Bringing Authentication Security Out of the Dark Ages


Cyber threats have grown increasingly sophisticated in recent years, with an expanding attack surface, today’s hybrid work environment and new vulnerabilities introduced by the IoT are a few of the challenges. Despite this evolving landscape, most organizations have yet to modernize their authentication security to effectively prevent password-based attacks and related vulnerabilities. With the most recent DBIR finding that compromised credentials are behind more than 50% of breaches, it’s imperative that companies act now to bolster authentication security.

To understand more about this issue, Enzoic recently commissioned a survey of over 480 cybersecurity professionals. The State of Authentication Security Report underscores that—despite the passwordless hype—username and password combinations remain the primary authentication mechanism, with nearly 70% of companies utilizing this method. By contrast, only 12% of organizations are deploying passwordless strategies.

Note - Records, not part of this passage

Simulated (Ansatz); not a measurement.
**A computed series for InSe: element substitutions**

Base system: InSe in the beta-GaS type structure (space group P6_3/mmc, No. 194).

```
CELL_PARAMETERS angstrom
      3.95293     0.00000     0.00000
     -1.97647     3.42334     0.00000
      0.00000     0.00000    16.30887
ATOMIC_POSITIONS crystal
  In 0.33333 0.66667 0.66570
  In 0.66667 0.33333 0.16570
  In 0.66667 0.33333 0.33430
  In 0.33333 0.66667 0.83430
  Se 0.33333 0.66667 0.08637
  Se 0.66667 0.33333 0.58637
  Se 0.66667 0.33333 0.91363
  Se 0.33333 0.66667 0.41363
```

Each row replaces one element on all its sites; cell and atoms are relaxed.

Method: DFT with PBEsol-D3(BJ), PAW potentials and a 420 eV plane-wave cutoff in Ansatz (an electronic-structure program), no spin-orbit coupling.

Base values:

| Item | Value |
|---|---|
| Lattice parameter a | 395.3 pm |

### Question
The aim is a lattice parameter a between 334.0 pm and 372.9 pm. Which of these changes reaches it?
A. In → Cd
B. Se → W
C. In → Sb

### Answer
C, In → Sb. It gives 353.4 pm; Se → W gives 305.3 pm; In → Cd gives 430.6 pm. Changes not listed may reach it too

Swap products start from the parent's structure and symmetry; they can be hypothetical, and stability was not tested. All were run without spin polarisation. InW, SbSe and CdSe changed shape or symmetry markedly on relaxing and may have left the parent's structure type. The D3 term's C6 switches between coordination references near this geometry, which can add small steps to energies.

Legacy Approaches Weakening Password Security

Unfortunately, many companies are failing to evolve password management to reflect the current threat landscape. What’s more, the majority of those surveyed continue to follow legacy practices that have actually been found to weaken credential security.

For example, 74% of companies require forced resets every 90 days or less. Not only does this generate more work for employees and IT alike, it also fails to align with NIST’s updated password policy recommendations. The latter, along with Microsoft and other leading organizations, have found that employees typically select easy-to-remember credentials or swap out one letter or character when faced with frequent resets—resulting in a weak credential that threat actors can easily exploit.

The Dark Web Dilemma

Password reuse is another problem contributing to authentication security challenges, with Google finding that employees reuse a single password an average of 13 different times. The volume of breaches means that the Dark Web has become a treasure trove of this information; hackers can easily find and obtain lists of compromised credentials to fuel ongoing password-based attacks.

Our research highlights that most companies are aware of this vulnerability, with 84% of respondents concerned about weak and compromised passwords. However, many fail to grasp the extent of the threat—46% estimate that less than 1/5 of their passwords could be found on the Dark Web, while another 26% are unsure what percentage might be available there.

The Case for Credential Screening

This underscores the importance of modernizing authentication security to incorporate screening for compromised credentials—something that less than half of the respondents in our survey are currently doing. Enzoic helps companies protect against this threat by screening password and username combinations against its proprietary database of billions of exposed credentials. We maintain the latter using a combination of proprietary automated processes, submitted contributions, and research from our threat intelligence team. Because our database is automatically updated multiple times per day, organizations can be assured that their password security reflects the latest breach intelligence.

Another key benefit of our credential screening solution is that it eliminates the IT helpdesk burden of frequent resets and other legacy approaches while offering a more frictionless user experience. Because the screening happens automatically in the background, non-compromised users gain efficient access to their accounts and services. Should a compromise be detected, organizations can automate their response with a range of actions, including the immediate disabling of the account in question.

The Path Forward

While there are many unknowns in cybersecurity, there is one universal truth: hackers will continually hunt for new ways to exploit companies for financial gain and other nefarious purposes. With the DBIR and other studies repeatedly pointing to compromised credentials as a common threat vector, it’s imperative that organizations act today and shore up authentication security.